Building 'The World'

I wrote in my last post about the three spheres of awareness I begin thinking about and crafting when I start an historical novel. These are: The World, The Voice, and The Event. These areas of awareness are overlapping, naturally, but each one requires slightly different approaches. I'll talk first about The World.

My goal is to create the historic world of the novel so that it lives and breathes in present time for my reader. I do this through detail. I work to weave fact-based details into my characters' experiences, their activities, their relationships, their conflicts, and their dialogues with each other. Where do you get the details? You can start by collecting photos, especially if you're a visual person. I keep mine in a private Pinterest file, or you may print them and put them on a board. But if you're going to create an entire world for your novel, you're going to need more than pictures. You will have to experience the world you're writing about, and you're going to need to experience it with all five senses.
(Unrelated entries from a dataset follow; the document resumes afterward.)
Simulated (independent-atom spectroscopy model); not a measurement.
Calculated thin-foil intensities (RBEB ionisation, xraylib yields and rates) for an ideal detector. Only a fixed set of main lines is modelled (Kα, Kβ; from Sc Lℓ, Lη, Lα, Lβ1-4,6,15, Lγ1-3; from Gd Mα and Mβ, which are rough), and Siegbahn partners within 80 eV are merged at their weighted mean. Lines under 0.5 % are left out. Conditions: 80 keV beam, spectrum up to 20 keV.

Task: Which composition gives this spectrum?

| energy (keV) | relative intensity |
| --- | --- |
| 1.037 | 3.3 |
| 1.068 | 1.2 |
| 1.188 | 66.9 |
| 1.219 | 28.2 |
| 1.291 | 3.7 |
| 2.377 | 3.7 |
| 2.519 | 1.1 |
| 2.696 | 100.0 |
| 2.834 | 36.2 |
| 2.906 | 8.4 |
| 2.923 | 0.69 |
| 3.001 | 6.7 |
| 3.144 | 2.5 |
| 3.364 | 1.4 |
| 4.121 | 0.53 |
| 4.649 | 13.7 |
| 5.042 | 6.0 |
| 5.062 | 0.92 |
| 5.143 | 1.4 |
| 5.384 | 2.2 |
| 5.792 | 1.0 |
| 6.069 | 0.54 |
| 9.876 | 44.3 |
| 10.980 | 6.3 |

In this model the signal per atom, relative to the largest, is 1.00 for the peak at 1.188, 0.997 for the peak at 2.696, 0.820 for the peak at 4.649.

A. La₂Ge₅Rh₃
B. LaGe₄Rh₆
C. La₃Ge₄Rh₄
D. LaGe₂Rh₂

For instance, before writing The Second Mrs. Hockaday, I spent years visiting Civil War battlefields, museums and historic sites. When I began in earnest on the novel I sought out specific sites in my region -- notably an antebellum manor house and an historic upstate farm -- which I visited on quiet week-days and in the off-seasons. This cut down on the number of people around me (and their cell-phones!) as well as mechanical intrusions, like landscapers using weed trimmers. On a quiet day, I found I could really get in touch with the special atmosphere of these places: the smell of the manor house (woodsmoke and bitter herbs), the sounds on the farm (clink of a harness, bullfrogs singing in a spring pond, someone hefting an ax at the edge of the woods) and the feel of things (the heft of coin silver, roughness of homespun, coarse texture of a collard leaf). I photographed all these things, but more importantly, I took notes of all my sensory impressions, knowing that my characters' senses would be engaged in the same manner.

As a novelist, I'm aware I'm only going to use a small percentage of what I write in my notebook, but that small percent is priceless. It is literally food for the imagination: it's how I spin fact into fiction.

Next time: The Voice.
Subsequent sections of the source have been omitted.